Sea of Madness
In the back of our heads we have an image of how people around us and the rest of the world SHOULD be. We look back to where we’ve traveled in this life journey and we think of how everything COULD have been. We are lucky if things were and are close enough to these expectations. How unfortunate we must feel if it were otherwise, yes?
It is this falling short of expectations that we need to manage correctly because failure to do so can cause irreparable stress and damage.
I cannot seem to find the post where I may have mentioned that lesson I learned that life is like a wild river ride. There is the slow flow, rapids, twists and turns, obstacles and debris. Perhaps there is even the fearsome Piranha or Croc that would eat us alive if we are unfortunate enough to take a dip at the wrong section. There are many things beyond our control regardless of how we imagined the river to be. As we go down the river, there is no getting upset at why the river is the way it is, why obstacles and debris get in the way, why the treachery and danger lie where they do. We deal with it as best as we can with the advanced knowledge of the river from those who have been there before but more importantly, facing situations that we may discover for ourselves. But always never letting it get the better of us but rather maneuvering ourselves out of the situation and staying out of trouble.

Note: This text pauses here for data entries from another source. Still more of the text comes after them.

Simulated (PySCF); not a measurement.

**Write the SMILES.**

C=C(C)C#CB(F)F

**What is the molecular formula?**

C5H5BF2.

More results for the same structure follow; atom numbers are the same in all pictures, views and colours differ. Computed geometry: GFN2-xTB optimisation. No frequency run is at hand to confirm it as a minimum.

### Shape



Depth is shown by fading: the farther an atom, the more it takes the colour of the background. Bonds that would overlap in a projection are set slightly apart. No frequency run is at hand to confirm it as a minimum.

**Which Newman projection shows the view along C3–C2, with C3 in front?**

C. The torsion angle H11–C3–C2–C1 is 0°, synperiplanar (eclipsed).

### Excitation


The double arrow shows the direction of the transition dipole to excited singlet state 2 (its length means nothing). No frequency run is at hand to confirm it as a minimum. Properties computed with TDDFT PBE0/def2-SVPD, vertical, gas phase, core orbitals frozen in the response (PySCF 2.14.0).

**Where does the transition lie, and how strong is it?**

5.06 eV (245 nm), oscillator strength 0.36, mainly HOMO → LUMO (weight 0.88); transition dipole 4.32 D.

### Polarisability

So I wonder why is it that in the real world we get upset when traffic is awful, when people behave outside our box of expectations, when things go wrong, when the weather becomes unbearable or the cupboard is bare, when nothing seems to turn out as expected. And because of this we stress out, get cranky, mad, get overburdened, smoke and drink ourselves numb or simply go into depression. Why can we not just take things for what they are and deal with them accordingly.
I remember now..it was not about a river but a walk through a forest in my post Perception “When I get irritated by people or their behavior, I wonder why I don’t react in the same vicious way when I walk in the woods and mosquitoes, flies and other insects pester me or even when a log or rock blocks my path. I take this attitude when I want to have a peaceful day or need to go through heavy traffic. I imagine walking through a jungle where I have no judgement over the conditions and creatures that threaten or get in my way. Instead I deal with them as givens in a wild world and act accordingly. Can you imagine screaming at a fly or cursing a boulder? Or allowing cows’ dung in the middle of the path to ruin your day/vacation?”
I get misunderstood a lot when I define people and situations as they are. When I tag someone as lazy, incompetent, disrespectful, dishonest, hardworking, assertive, loud, shy, liar, reliable or whatever personality type they may exhibit, it is based on what these persons have chosen to manifest and show me. They can brag about how great they have done in the past but their present actions and results will be the final judge. They can give me references of people they work greatly with but how we relate to each other defines our compatibility. I have seen brilliant people reduced to a flicker. I have also seen mediocrity turn into excellence. I don’t take people for what they have been or how they are with other people. I take them for what they are…now…with me. This tendency to define people gave rise to the monicker “profiler”. Yes I confess. I profile every person I meet. I define every situation I’m in. And for very obvious reasons. In order to know how I need to relate to them (personal universe). I cannot be expected to be candid and open with someone who is a gossiper and rumor monger. I cannot be casual in precarious situations. I cannot entrust something to someone who is not trustworthy. In many instances honesty is not the best policy.
As a life coach, I have made it a point to get to know the people I work with. Just like a basketball player, I need to know my team so that when the last seconds of the game require the crucial 3 point shot I know whom to pass the ball to. I also need to get to know my opponents so that I can avoid or brace myself from the dirty players. For a team coach, a game plan cannot be designed effectively without knowing the players first.
I go through life seemingly unaffected, cold, harsh and brutal appearing to be self centered and inconsiderate. I am only taking care of my sanity because I will never let the nature of the wild river, its obstacles and debris, hidden dangers and threats, my own delusions and false expectations get the better of me. I treat people and situations just they way they are. No presumptions, no illusions. Just simple objectivity.
I guess when we consider the complexity of life…it is no longer a wild river ride…it is a sea of madness. Sail On!